This is what Bernardine means by “united with us in every way.” Other modes of love preserve a certain exteriorness — God remains, in some respect, across from us, facing us, speaking to us. In the Eucharist, that spatial and relational distance is annihilated. He enters the interior of the body, moves through the blood, is present in the marrow of the spiritual life. There is no more intimate human act than eating. There is no more intimate divine act than becoming what is eaten.

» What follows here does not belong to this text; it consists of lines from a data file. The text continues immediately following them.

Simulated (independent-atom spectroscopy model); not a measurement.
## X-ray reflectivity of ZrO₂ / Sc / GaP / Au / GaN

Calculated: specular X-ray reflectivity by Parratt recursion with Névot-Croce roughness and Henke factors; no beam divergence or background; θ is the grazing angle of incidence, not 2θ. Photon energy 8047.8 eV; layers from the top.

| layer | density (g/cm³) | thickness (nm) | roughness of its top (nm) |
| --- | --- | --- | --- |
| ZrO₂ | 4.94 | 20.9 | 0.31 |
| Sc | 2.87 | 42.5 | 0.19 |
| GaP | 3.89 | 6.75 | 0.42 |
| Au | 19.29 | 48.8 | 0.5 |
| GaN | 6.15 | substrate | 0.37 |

The Kenotic Logic of the Bread
The Greek theological term kenosis — from Philippians 2:7, “He emptied Himself” — describes the divine self-emptying that begins in the Incarnation. Bernardine’s insight is that the Eucharist is kenosis taken to its absolute terminus. In the Incarnation, God assumes flesh while remaining unmistakably God — His glory is veiled, but His person is not negated. In the Eucharist, the appearance is of bread and wine, humble, breakable, consumable. The condescension goes further. He hides Himself not in a glorious human body but in the ordinary material of daily nourishment.
The medieval mystics spoke of this as the abjectio — the abasement — that is simultaneously the highest exaltation of love. To become food is to place oneself wholly at the disposal of another. It is the logic of the servant (John 13) extended to its sacramental consummation: not merely washing feet, but giving the very self as daily bread.
How Does St. Bernardine Connect This to Union — “In Every Way”?
The phrase “united with us in every way” is not rhetorical flourish. Bernardine is making a precise claim about the comprehensiveness of Eucharistic union. Consider what “every way” encompasses in Scholastic anthropology: the human person is body, soul, and spirit — and the Eucharist reaches all three registers.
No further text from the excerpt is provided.